NO. 7


Lash runs into history


After his death, he was inducted into the U.S. Track and Field Hall of Fame


As Don Lash was growing up in Auburn, he loved running, and he eventually ran into history.

A 1988 Sports Illustrated article called Lash, "the first great American distance runner," and "possibly the best U.S. cross country runner ever."

Lash's career started with a 1933 state high school championship in the mile with a time of 4:30.5. After leaving Auburn, he went to Indiana University where he persuaded coach Billy Hayes to give him a chance.

During Lash's first cross country meet that fall, he finished third. It was the last time he would ever lose a cross country race. In 1934 he started a streak of seven consecutive AAU national championships. The streak finally ended in 1940 with his 12th national title in running overall. Pat Porter finally broke the record with his eighth national cross country title in 1989.

While at IU, Lash broke two of Paavo Nurmi's records for the indoor and outdoor two-mile run. He also anchored the Hoosiers' medley and four-mile relay teams to world records, and became the first American to finish the two-mile run in less than nine minutes. From 1935-1937, he held several national records from 3,000 to 10,000 meters.

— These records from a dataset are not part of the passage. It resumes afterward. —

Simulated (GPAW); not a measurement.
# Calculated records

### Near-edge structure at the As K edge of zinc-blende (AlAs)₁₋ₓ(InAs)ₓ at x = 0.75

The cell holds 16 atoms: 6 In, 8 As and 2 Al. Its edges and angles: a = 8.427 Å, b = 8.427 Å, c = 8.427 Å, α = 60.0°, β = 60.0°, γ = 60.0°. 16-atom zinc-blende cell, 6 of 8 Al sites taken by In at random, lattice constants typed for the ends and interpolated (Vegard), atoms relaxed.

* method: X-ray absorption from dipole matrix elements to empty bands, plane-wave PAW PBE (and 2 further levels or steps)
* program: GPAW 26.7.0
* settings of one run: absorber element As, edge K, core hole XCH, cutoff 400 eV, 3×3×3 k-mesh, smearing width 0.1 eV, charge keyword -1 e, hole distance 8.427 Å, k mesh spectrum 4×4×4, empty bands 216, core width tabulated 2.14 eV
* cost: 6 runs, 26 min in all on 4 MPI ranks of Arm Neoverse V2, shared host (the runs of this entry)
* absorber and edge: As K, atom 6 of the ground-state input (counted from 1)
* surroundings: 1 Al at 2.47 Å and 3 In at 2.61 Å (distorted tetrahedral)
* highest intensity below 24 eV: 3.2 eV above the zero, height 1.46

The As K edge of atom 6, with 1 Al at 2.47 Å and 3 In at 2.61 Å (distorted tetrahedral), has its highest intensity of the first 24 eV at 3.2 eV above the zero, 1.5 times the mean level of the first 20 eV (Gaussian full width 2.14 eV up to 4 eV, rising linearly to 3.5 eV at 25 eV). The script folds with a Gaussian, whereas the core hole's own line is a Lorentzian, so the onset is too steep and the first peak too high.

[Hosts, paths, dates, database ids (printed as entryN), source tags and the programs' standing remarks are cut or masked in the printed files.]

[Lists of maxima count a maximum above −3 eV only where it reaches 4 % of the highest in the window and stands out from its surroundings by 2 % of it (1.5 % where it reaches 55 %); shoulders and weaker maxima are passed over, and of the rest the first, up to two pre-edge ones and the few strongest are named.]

In recognition of his accomplishments, Lash was named the 1938 winner of the James E. Sullivan Award, which is given to the nation's top amateur athlete.

About the only time Lash failed came during the 1936 Olympics in Berlin. Lash had qualified in the 5,000- and 10,000-meter events, but finished 13th in the 5,000 and eighth in the 10,000. Lash blamed his failure on the 10-day ocean ride to get to the games, saying he had gained 10 pounds. His dream was to come back for the 1940 Olympics in Tokyo but the event was canceled by World War II.

Lash's cross country title streak ended after winning in 1940. In 1941 he left his job with the State Police and joined the FBI, where he stayed for 21 years. After retiring from the FBI, Lash served five two-year terms in the Indiana General Assembly. Gov. Otis Bowen named him a Sagamore of the Wabash in 1979.

He was made a charter member of the Indiana University Hall of Fame in 1982.

Though he died Sept. 19, 1994, Lash was inducted into the Amateur Athletics Union Hall of Fame and the U.S. Track Hall of Fame in 1995.